Organize Next Year’s Schedule Right Now

Organizing your life can be daunting. But if you take a year-by-year approach, you can get organized for good in 2012  

Credit: Flickr/mcgraths

Whether you use a computer or paper, you can start planning for next year now

Organize your annual schedule at the start of the year to avoid missing out on events

Readers of this blog know about my ongoing struggles to cope with masses of paperwork and mounds of e-mail. While I haven’t conquered the paper monster yet, I have learned how to use one simple technique that allows me to plan for events in the upcoming year.

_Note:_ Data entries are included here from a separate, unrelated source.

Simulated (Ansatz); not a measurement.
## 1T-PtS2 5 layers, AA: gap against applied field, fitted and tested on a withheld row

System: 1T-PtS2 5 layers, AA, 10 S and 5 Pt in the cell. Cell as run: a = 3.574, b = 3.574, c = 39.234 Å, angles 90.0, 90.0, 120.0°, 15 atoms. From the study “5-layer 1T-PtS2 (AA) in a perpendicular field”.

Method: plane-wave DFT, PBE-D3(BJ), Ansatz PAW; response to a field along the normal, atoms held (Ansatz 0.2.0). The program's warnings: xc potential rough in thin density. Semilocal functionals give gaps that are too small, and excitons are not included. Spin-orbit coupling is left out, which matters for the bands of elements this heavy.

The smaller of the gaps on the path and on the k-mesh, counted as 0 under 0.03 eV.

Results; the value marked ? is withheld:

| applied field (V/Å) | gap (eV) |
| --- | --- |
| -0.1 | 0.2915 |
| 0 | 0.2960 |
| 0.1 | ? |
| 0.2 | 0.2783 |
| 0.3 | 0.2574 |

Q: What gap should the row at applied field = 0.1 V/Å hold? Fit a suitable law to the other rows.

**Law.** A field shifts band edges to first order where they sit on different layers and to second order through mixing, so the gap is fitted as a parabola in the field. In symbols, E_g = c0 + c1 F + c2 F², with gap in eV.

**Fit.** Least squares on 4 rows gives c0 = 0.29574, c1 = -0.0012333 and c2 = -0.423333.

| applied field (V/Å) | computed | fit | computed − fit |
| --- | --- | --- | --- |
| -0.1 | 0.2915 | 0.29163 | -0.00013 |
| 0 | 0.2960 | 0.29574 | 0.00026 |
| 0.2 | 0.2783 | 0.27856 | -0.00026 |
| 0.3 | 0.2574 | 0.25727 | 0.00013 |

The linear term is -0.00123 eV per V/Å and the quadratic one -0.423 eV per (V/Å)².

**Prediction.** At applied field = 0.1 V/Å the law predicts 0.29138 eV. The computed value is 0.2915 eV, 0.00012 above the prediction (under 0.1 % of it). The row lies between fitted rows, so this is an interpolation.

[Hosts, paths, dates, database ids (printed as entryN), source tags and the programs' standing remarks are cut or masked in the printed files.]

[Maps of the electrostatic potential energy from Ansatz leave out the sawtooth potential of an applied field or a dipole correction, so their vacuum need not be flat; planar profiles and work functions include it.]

Whenever I come belatedly across an event, a festival, or contest that occurs annually, instead of lamenting the fact that I’ve missed it, I flip to the last week of this year’s agenda (I use the Moleskine weekly notebook) and write the date and the item down. (Those of you who use electronic calendars have it even easier, because you’re not limited to the current year).

Schedule Now When You Have the Time

This year I’ll miss the Okanagan’s Fall Wine Festival, as well as the deadline to apply for funding for a project. Next year, I’ll be ready in plenty of time because I’ll already have the dates written down. By scheduling at the beginning of next year, I’ll be fresh and I’ll have pletny of advance notice for that year’s events.

Instead of regretting a missed chance to apply for that annual scholarship or attend that fun-sounding exhibition, I can resolve to do so next year.

Make Sure to Schedule Events You Want to Attend Again

If you’re super-organized, you can even make note of great events you did attend, like the Vancouver Symphony Orchestra’s annual free concert in Deer Lake, so you’re sure to go again next year. Some organizations will even allow you to sign up to receive automated e-mail notices as deadlines or events approach. (I’ve already got enough e-mail, so I always uncheck this box).

Planning for next year in these small matters might seem counterintuitive if you’re more of a plan-as-you-go type. Still, there’s something highly satisfying about knowing when you’re going to apply for that grant in advance, instead of scrambling to complete an application at the last minute or, worse, turning up only to hear the show’s sold out or the hall is full.

Give it a try and let me know if it works.